Planning / Design Off-Grid Solar System

Modern battery-based off-grid solar systems offer more than just a DC-to-AC power source, they can charge batteries, select from multiple power sources, and control external functions. Here are a handful of steps you will need to take to plan for your off-grid purchase.

Appliance & Equipment Load List: List and add up your daily electrical equipment load demand in watt hours (wh):

Watt hours (wh) and amp-hours (aH); Watts = Amps X Volts. Watt hours are the most common measure of electricity usage and are the easiest to understand. Amp Hours = Watt hours / System Voltage. Many professional system designers will use amp hours to size a system because amp hours takes into account real world behavior of solar panels and battery banks. Either method will arrive at the same conclusion if done properly. For our purposes here, we will primarily use watt hours (wh) when sizing the number of solar panels (and inverter) and amp hours (aH) for our battery selection.

Energy Load Worksheet

TIP; What’s the difference between watts and watt hours? A watt = one joule “per second” and is a measurement of the rate of power flowing. 1 watt is a unit of energy equal to the power of one watt operating for one hour (3,600 joule’s). Watt and watt hours are often interchanged and misused. 1 watt hour (wh) = 1 watt of power supplied for 1 hour. Think of watts (w) as the speed you’re running and watt-hours (wh) as the distance you ran. A light bulb rated at 20 watts, in 1 hour it will consume 20 wh, and in 5 hours it will consume 100 wh.
System Voltage:

Higher voltage means less resistance which allows equipment to run cooler. Cooler electrical equipment = longer life.

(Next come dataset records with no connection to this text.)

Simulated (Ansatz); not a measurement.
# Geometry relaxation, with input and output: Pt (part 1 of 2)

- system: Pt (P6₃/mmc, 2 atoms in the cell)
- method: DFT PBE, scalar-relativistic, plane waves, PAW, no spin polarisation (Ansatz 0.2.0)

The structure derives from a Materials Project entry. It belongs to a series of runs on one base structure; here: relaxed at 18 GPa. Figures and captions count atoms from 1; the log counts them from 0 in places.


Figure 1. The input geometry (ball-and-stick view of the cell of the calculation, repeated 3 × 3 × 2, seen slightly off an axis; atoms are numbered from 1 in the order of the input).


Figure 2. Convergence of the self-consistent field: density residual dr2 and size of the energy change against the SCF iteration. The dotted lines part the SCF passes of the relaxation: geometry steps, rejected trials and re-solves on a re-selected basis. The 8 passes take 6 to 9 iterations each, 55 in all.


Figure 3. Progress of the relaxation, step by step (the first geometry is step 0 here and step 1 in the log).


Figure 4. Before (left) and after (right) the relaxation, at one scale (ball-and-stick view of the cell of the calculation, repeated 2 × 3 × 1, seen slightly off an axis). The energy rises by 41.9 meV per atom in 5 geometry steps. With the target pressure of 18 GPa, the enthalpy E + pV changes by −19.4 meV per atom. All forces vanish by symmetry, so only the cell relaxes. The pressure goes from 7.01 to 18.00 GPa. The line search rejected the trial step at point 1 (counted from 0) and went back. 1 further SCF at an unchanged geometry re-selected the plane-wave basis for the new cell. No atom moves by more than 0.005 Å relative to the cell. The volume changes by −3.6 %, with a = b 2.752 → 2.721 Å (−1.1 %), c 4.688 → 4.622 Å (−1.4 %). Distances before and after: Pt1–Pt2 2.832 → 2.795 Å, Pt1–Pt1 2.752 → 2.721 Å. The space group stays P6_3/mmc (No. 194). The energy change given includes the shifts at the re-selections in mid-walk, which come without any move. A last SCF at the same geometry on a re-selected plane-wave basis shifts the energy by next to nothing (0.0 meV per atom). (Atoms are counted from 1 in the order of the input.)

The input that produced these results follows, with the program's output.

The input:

Your system voltage means the nominal voltage you select for your battery bank, charge controller and inverter (if you are planning to use one). Here are some things to consider when choosing your systems voltage:

The DC system voltage is established by the battery bank in off-grid systems. A major factor in making this decision is how much power will be required from the batteries. As power demands increase it is advisable to raise the battery voltage. This voltage is important because establishes the type of charge controller and inverter that will be selected. The selection of the battery bank voltage affects the currents. A 1200 watt off-grid system operating at 12 volts draws 100 amps. (1200w / 12v = 100A). The same system draws only 25A at 48 volts. Lower amps reduces the size of conductors, over current protection devices, disconnects and charge controllers. Additionally, since voltage drop and power losses are smaller at lower amps, higher voltage off-grid systems are more efficient. As a rule of thumb, off-grid systems up to 1000 watts use a minimum 12 volt battery bank which limits DC currents to less than 84 amps. For 2000 watt systems, 24 volt battery banks are used. For 5000 watt system a 48 volt battery bank should be selected.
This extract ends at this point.